Cloud computing and other technology advances have shifted IT’s role in the enterprise from a cost center to adding business value. That’s one of the conclusions from the latest State of IT report released April 26 by Salesforce.com
“We continue to see an industry trend accelerating where IT overall is moving from a cost center to a value driver,” Dylan Steele, vice president of platform marketing at Salesforce, told eWEEK. “From a technology standpoint, you see IT really delivering bottom line value and ROI when it’s focused on the customer experience in things like reduced service times.”
For this year’s report Salesforce broke out what it identified as high-, low- and under-performing IT departments based on how IT teams described their own operations. Only 15 to 18 percent rated themselves as high performers versus their peers.
Steele says the results reflect the importance of investing and focusing on customer experience. In the survey, 94 percent of high performers said their job was about enabling better customer experience and 74 percent of all respondents concurred.
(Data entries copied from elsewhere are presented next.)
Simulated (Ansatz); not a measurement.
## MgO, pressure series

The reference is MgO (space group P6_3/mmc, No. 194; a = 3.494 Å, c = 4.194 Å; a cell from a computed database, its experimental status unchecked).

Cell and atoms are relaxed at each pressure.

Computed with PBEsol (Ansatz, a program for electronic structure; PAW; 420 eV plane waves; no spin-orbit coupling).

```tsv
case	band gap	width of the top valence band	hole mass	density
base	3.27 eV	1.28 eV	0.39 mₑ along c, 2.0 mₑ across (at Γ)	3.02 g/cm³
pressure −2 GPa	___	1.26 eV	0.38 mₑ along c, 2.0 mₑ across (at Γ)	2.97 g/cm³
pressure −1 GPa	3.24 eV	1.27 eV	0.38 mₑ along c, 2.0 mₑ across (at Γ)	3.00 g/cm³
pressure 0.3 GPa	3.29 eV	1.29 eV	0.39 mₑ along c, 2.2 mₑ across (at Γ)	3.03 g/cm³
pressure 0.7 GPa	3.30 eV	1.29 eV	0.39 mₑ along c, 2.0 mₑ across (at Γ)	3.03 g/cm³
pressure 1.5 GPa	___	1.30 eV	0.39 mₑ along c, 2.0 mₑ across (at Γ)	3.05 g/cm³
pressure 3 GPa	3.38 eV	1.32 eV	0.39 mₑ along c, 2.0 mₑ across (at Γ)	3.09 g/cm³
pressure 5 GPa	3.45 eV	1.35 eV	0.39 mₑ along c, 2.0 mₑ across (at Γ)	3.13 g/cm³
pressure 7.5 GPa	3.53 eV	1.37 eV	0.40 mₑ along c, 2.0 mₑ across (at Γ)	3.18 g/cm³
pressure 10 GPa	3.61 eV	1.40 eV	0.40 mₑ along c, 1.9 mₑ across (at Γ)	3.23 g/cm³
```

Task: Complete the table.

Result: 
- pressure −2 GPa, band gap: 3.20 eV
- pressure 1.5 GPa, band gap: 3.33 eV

“Think about airline industry. If you don’t have metrics focused on the customer experience nothing else matters,” says Steele. “You might say we left on time and all the systems worked correctly, but the ball got dropped at the customer experience level and that’s where IT has to be involved delivering a digital experience to the customer, but also to employees. They need the right tools.”
Pund-IT analyst Charles King says enterprises have been moving to make IT more of a value driver for years, but the goal has been a moving target.
“Virtually every organization wants IT to cut costs or have it do more for the bottom line,” King told eWEEK in an email. “Data center automation has helped businesses capture the ‘do more with less’ benefits from IT. Another trend is to shift the costs onto the individuals and groups using the most IT services and resources.”
The report also breaks out innovation as a potential driver of value. The top performing IT teams in the survey were 3.5 times as likely to say innovation was a high priority as the underperformers. “The challenge is, how do you balance the demand for keeping the lights on and freeing resources to innovate?” said Steele.
“Automation is one part of it. As the report shows, 81 percent of IT organizations will increasingly automate to allow innovation over the next 12 to 18 months.”
Much of that innovation will come from emerging technologies that include IoT, advances in data science to handle big data, AI and mobile. Salesforce and other companies are building in more data science capabilities into their services to help minimize the need for specialists. “There are fewer data scientists available than what companies want to hire,” said Steele.
Salesforce has made a big investment in AI, specifically its Einstein software designed to analyze data and provide sales people with customer leads and suggested courses of actions.
The report suggests AI will have a major impact as three-quarters of business buyers and 51 percent of consumers expect that by 2020, companies will, with the help of AI, anticipate their needs and make relevant suggestions before they contact them.
Among employees, 65 percent indicated they believe AI that automates or assists in work-related activities will have a major or moderate impact on daily work life at their organization by 2020.
There will undoubtedly be further advances in AI over the next few years that could validate the report’s forecast. But for now, analyst King says more work remains:
“I believe we’re still extremely early in the cycle of AI as a business solution. There are a lot of extremely intriguing technologies and great potential but it will take a while longer to shake out which companies are doing solid sustainable work and which are heading for dead ends.”
In the Salesforce report only 20 percent of IT leaders said that their technology plans regarding AI are comprehensively defined and 23 percent said the same for their AI business plans.
Steele said one trend he expects to be even more prominent in next year’s report is the rise of so-called “low code” which is a way to design and develop software faster with minimal hand-coding. “I see more and more tools emerging and Salesforce was in this early with Force.com. Low code is attractive because it lets everyone in the business build and consume apps in the easiest way possible.”
The State of IT report was based on a blind survey conducted January-February, 2017 that generated responses from 2,263 full-time IT leaders that were not limited to Salesforce customers in the U.S., Canada, U.K./Ireland, France, Germany, Netherlands, Japan, and Australia/New Zealand.